Take a trip to last century's Alaska through Muir's clean, easy-going, enthusiastic prose. He wrote the way he took pictures, with insight, attention, care and genuine feeling. It's a lovely look into a beautiful land and its inhabitants the way it used to be, told in a flowing narrative that is far less rushed than contemporary travel tales.

Reviews

Rating: 5 / 5
Date: 2010-08-09
Summary: "Breath taking"

I have traveled to Alaska twice, and I simply cannot get enough of the glaciers. I wanted to read this because I had heard that Muir too felt the same that I feel of the glaciers. I was NOT disappointed! His trek to seek out the glaciers reminds me very much of how I would like to seek out each and every glacier. To me climbing the face of a glacier is just a dream, a dream that you can almost live out while reading this book. I felt like I was a part of the glacier crevices or part of the ice flow. I was traveling in the canoe right along with Muir. This was the first book of his that I read, and now I am hooked!!!


Rating: 5 / 5
Date: 2010-07-22
Summary: "Travels With John: Better Than Ever 130 Years Later"

Travelling Alaska with John is to see, hear, feel, taste, smell, experience the response of a God-intoxicated man to almost unearthly splendor. Muir's passions were elemental: apprehending the Divine through an understanding of nature, and hence, the protection and preservation of this voice of the sublime.

He travelled to Alaska five times over a 30 year period. This book, only completed a few years before his death, polishes the field notes of his earlier trips and offers almost unedited, his journals from the last journey. Muir's interests begin with geology, specifically how the U-shaped valleys of both Yosemite and the Alaskan fjord-land resulted from glacial actions. Beginning with ice, they include the land, the trees, the waters, the fish, the First Americans living in the harsh beautiful world, the scientists, the missionaries, transportation, food, and in a chapter that cries to be read aloud, Muir's experience of a sunrise like the eighth day of Creation and of the Northern Lights.

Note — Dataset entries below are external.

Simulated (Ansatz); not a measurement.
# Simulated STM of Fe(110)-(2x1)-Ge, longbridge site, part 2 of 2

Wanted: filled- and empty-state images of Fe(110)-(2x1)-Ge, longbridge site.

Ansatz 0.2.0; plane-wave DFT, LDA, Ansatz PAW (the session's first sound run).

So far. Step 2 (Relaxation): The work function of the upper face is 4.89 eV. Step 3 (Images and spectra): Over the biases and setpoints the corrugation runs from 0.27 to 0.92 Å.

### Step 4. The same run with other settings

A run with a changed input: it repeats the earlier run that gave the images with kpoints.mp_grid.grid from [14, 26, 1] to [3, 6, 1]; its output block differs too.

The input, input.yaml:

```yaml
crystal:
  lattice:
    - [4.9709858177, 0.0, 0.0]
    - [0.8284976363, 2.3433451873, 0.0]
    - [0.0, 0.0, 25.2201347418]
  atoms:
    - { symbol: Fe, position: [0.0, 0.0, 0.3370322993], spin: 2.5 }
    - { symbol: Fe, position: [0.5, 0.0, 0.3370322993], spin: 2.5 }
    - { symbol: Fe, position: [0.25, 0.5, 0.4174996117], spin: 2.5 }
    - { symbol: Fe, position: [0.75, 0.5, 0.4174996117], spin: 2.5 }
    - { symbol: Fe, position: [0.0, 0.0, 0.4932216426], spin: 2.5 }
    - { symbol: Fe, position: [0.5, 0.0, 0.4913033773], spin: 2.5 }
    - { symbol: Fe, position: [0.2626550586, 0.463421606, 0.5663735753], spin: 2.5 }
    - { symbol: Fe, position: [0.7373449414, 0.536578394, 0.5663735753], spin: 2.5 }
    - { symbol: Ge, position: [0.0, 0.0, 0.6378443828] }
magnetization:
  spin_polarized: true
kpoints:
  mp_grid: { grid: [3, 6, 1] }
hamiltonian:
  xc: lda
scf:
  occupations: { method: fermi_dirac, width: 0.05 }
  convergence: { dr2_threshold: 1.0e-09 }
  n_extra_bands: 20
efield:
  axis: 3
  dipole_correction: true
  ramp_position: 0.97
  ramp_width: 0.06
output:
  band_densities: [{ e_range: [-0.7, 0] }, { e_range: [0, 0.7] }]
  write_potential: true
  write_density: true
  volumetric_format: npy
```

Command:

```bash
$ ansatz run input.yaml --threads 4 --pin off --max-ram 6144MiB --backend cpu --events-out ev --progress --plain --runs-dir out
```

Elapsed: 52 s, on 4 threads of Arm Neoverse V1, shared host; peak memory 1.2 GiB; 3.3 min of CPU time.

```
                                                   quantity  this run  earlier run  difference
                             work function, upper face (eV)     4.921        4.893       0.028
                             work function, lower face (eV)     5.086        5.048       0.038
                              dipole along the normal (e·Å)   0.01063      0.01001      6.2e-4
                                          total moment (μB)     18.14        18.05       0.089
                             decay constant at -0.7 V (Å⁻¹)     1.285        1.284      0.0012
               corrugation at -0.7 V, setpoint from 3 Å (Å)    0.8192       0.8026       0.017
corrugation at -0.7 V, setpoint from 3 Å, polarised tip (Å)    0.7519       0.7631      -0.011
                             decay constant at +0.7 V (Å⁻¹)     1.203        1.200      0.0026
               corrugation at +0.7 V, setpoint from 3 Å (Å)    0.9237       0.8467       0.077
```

One remembers vignettes of one's own travels. So vivid, so immediate are these stories that they become part of your own memories. Raining is it? Experience laying your already soggy sleeping bag down in a bog so wet you strip off and shiver your way through the night, then arise---not like new-made bread---but to wring the water from your clothes and bag and slog on. Thinking of what it would be like to walk across that glacier? Start out early, accompanied by a dog who had more loyalty than brains and got over jagged ice frise-de-cheval points, across crevasses, up treacherous slopes----to get to the other side, and then come back at night, having to encourage the now-alarmed dog to leap those widening chasms, risking your own neck to get the crittur home.

Those going to Alaska could hardly have a better companion. The book is portable and a bargain. And those who travel widely through the frigates of books, like Emily, will find their world enlarged and enobled in the company of this good and brave man who did so much to preserve our wild, beautiful places.




Rating: 3 / 5
Date: 2009-01-06
Summary: "A Visit To Pristine Alaska"

"Travels In Alaska" is, essentially, a diary which John Muir kept during his three visits to Southeastern Alaska from 1879-1890. In the course of his travels he describes the Indians, plants, wild life, mountains and glaciers. He is especially interested in his explorations of the glaciers. He provides the reader with an insight into pristine Alaska. His comments about retreating glaciers are of interest given the current claims of man-made global warming.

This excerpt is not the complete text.